One of the challenges for cash-strapped startups is paying market rate salaries. In lieu of standard salaries, equity is often a strong component for alignment of interests, upside in the event of an exit, and to compensate for lower salaries. Only, in areas outside of Silicon Valley, equity is often not viewed as being worth much due to so few exits and such little lore of millionaires created from stock options.
What might the trade off between salary and equity look like? Here are some questions to ask:
- What’s the market rate salary for this position? What’s the difference between the offer and expected salary?

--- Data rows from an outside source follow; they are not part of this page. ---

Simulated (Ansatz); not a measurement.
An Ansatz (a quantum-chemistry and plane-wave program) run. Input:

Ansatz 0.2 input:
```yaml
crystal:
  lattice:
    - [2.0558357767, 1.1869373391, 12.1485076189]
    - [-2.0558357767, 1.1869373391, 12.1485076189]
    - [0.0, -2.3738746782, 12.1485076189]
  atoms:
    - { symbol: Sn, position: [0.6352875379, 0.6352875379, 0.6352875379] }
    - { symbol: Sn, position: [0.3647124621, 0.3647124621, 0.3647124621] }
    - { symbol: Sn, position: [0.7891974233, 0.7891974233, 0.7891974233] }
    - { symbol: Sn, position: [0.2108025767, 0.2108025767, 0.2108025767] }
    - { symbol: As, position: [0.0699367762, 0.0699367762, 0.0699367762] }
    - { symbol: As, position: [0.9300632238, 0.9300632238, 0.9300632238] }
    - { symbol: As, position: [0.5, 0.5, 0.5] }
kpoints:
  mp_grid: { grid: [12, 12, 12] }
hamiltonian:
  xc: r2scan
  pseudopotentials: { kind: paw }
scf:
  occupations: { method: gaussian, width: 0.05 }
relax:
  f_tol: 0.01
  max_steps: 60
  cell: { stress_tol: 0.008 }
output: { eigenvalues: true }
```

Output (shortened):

- What’s the value of the company now and what could it be worth in four years? Example: the company is worth $1M now and expected to be worth $21M in four years (best case), so .1% of the equity might be valued at $200,000 based on .1% of the difference between $21M and $1M.
- What’s the risk profile for accepting the difference between current salary and potential upside? Example: assume salary is $5,000 per year less than market, so $20,000 in less total compensation over four years, but the upside of marking $200,000 from the stock for a 10x risk profile between one dollar in less current comp to 10 dollars of potential comp.
- What personal benefit is good/bad working in a chaos-rich startup environment vs a more established company?
Many startups have an equity component in their compensation and potential employees would do well to understand the salary and equity trade trade-off.
What else? What are your thoughts on the salary and equity trade-off in a startup?